Thursday, March 28, 2019

My Amazon Review of Idina Hoffman's "Ben Hecht: Fighting Words, Moving Pictures


On the Front Page of the Twentieth Century

Adina Hoffman has written an important biography the great screen writer Ben Hecht. She takes his life from the Lower Eastside of the 1890s, to Racine, Wisconsin, and then on to the newspaper world of Chicago, to Broadway and then on to Hollywood. In the 1930s Hecht became the highest paid screen writer in Hollywood turning out such classics as Scarface, Viva Villa, Gunga Din, Twentieth Century, Monkey Business and Wuthering Heights. He would also rewrite without credit Gone with the Wind, The Shop around the Corner, Mutiny on the Bounty and much later Casino Royal. Quite the career.

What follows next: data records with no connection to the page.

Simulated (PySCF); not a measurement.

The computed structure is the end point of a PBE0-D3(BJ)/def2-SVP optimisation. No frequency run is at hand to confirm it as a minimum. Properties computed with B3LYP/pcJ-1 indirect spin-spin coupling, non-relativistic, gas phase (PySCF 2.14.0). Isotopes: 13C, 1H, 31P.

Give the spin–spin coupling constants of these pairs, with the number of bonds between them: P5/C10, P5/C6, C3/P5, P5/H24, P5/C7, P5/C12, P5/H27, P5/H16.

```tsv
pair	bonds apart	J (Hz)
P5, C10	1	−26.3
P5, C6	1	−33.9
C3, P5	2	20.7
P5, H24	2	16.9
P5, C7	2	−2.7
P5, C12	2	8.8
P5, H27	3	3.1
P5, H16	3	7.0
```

While in Chicago he would meet Sherwood Anderson, Carl Sandberg and Theodore Dreiser all of whom would later become literary giants. It was his experience in Chicago newsrooms that inspired his Broadway hit, Front Page. Also as a reporter he covered postwar Berlin in 1919.

Hecht received perhaps the most famous telegram in all of Hollywood history. In late 1926 while in New York he received a telegram from his friend Herman Mankiewicz stating,

   “Will you accept three hundred per week to work for Paramount Pictures.
      All expenses paid. ……..”

And as they say, the rest is history.

Perhaps most interesting to me is how Hecht rediscovers his Jewishness in 1939-40 with the onset of World War II and the growing horror facing European Jewry.  He meets up with Peter Bergson who was the Irgun’s (Jewish liberation group) man in the United States and starts raising dollars to rescue the Jews of Europe. In 1943 he puts on an extravaganza in Madison Square Garden highlighting the plight of European Jewry titled “We Will Never Die.” He is assisted in the work with such show business legends as Billie Rose, Moss Hart and Ernst Lubitsch. The show would go national. Along the way he battles the then Jewish establishment figures who were reluctant to highlight the seriousness of the disaster.

Later in 1946 he works with Bergson to put on a Broadway show entitled “A Flag is Born” to call attention to the struggle to create the Jewish state. Again he uses is influence to raise money for the cause. He was so important that future Israeli Prime Minister Menachem Begin would attend his funeral.

I would have really liked to know Ben Hecht. He was vibrant and full of energy and Adina Hoffman tells his story well.